When You Start Cutting Special Needs Funding

The idea of cutting slashing special needs funding is appalling to me. This is the group that arguably needs their funding cut the least. It’s easy to dismiss this if you never had to sit through IEP meetings or worry about how your kid is going to succeed in school without receiving services. “Those are kids that would never make it anyways, so what does it matter?” is a sentiment that makes me cringe. This isn’t just going to affect those kids who may have severe disabilities, who deserve the dignity of going to school and learning and interacting with other people. Cutting this type of funding affects a broad range of students that you may look at and not believe that they receive services. But they are. And cutting those services will only hurt them.

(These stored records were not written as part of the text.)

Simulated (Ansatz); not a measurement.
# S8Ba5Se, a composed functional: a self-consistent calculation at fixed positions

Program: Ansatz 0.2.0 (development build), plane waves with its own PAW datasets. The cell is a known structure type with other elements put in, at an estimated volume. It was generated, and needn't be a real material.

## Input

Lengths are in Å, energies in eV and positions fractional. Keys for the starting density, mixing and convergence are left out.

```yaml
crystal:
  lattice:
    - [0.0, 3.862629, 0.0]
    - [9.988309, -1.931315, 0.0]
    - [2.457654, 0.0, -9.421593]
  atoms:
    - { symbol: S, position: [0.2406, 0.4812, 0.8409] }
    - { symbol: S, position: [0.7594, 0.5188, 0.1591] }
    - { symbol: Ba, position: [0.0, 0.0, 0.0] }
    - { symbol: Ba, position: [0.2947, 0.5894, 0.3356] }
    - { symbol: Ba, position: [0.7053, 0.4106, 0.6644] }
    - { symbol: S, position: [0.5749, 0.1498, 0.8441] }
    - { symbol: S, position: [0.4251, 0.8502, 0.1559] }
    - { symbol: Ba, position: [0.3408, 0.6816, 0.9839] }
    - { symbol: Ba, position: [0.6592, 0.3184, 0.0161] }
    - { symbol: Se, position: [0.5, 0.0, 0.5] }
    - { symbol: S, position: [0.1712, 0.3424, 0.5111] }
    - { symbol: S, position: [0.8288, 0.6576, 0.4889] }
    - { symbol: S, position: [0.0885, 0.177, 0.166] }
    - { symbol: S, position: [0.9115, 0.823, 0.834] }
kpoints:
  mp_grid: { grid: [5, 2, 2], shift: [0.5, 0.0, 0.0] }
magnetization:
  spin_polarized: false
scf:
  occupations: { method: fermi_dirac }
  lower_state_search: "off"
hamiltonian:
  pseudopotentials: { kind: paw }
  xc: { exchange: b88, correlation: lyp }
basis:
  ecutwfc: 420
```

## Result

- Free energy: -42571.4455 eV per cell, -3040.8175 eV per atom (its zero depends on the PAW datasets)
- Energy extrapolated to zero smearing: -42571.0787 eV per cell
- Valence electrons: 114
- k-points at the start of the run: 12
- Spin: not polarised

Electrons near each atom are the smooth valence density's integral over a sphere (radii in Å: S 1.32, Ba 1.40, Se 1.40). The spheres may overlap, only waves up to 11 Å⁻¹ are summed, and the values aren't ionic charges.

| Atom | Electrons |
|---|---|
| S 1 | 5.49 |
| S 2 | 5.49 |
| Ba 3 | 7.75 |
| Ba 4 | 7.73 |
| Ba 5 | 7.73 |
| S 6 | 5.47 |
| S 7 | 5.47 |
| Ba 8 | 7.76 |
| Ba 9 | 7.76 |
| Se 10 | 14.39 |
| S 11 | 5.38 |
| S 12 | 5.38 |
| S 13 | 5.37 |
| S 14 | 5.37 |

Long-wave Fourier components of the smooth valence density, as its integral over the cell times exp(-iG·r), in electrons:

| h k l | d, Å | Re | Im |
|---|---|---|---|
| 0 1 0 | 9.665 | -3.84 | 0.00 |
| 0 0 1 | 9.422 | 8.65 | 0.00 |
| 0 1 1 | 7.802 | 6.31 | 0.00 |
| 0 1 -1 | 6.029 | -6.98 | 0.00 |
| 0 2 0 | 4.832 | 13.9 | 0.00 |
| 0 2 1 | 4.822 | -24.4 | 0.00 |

It’s apparent that there is already a budget issue with funding special needs programs. I’ve seen it with my own eyes. My son’s early intervention services ended at 3, at which point I would either have had to hope that he got into this preschool program that offered these services or I would have to cough up money that I didn’t have. (Which I would have figured out, because that’s what you do.) When doing the evaluations, they met several difficulties along the way. First of all, he was still basically nonverbal just shy of his 3rd birthday. Secondly, he doesn’t have the focus or attention span to be bothered with testing. The tests came back inconclusive. That was a very bad sign that this nonverbal 3 year old was not going to get into a program that he really needed to get into. I was fortunate enough where that special needs team came together and realized there was a need, even if they had to really strain to get him into the program (he made it in for “self-control” issues).

The gamble paid off as the next year he did qualify for speech services. After getting those speech services? He just took off and not only did he start speaking very well, it turned out he could actually read. Which we wouldn’t have known had he not gotten these services. Had this team just dismiss him. They recognized that he was a bright child and that they needed to intervene to ensure that he could succeed in life. After he left preschool, he was out of these services. I thought I didn’t have to worry about it again. Until I did.

Again, in the meeting it was a struggle for the team. While they used a few technicalities as answers, it was needed otherwise my son wouldn’t get the services that they agree he needed. I’m lucky that I didn’t have to fight. Other parents aren’t that lucky. Those are the parents that suffer because the budget is already so tight for these kids. These kids are arguably the most vulnerable in the school system, especially for those “normal” kids like my son. Those kids where people don’t even realize that they are receiving services. Without receiving these services, my son could have easily become a statistic. He could be on the track of disciplinary issues or even eventually drop out because they are frustrated or dismissed as “unworthy” by a school system that values students based on testing and meeting a specific grade on unfair standardized tests. But for now, he is going to be fine.

That is until funding starts getting cut. Cutting the Special Olympics funding because “rich people will keep it afloat”? Are we seriously trusting fancy rich people do to things that don’t benefit their bottom line? But charter school funding remains untouched? Why not count on the rich people to put their money into those charter schools? Why cut services like the ones for those on the autism spectrum? Do you think rich donors are going to cover that too? It’s disgusting and appalling. These aren’t just issues that affect low income people. These are issues that the middle class are dealing with and the moment you ignore that, you are disproving anything that you have ever said about caring about the middle class. My son needed noise cancelling headsets to be okay in school. It took nearly 2 months to find a pair from someplace that was willing to share it because they didn’t need it at the time. The schools should be able to have those accommodations for the kids who need it. But hey, let’s cut funding to the special needs programs that kids rely on to succeed.

Make broad cuts that are necessary. If charter schools are really that great, parents can make that choice themselves. Don’t take money from public schools who actually need the money to improve. The special needs programs need more funding to keep up with the growing need, not getting cuts and forcing these school systems to refuse even more services than they already do for kids in need. If I didn’t have an excellent team supporting us, my son would’ve lagged behind. And if I need to, I will make it my mission to ensure other kids like him are taken care of. And I’m one hell of a fighter.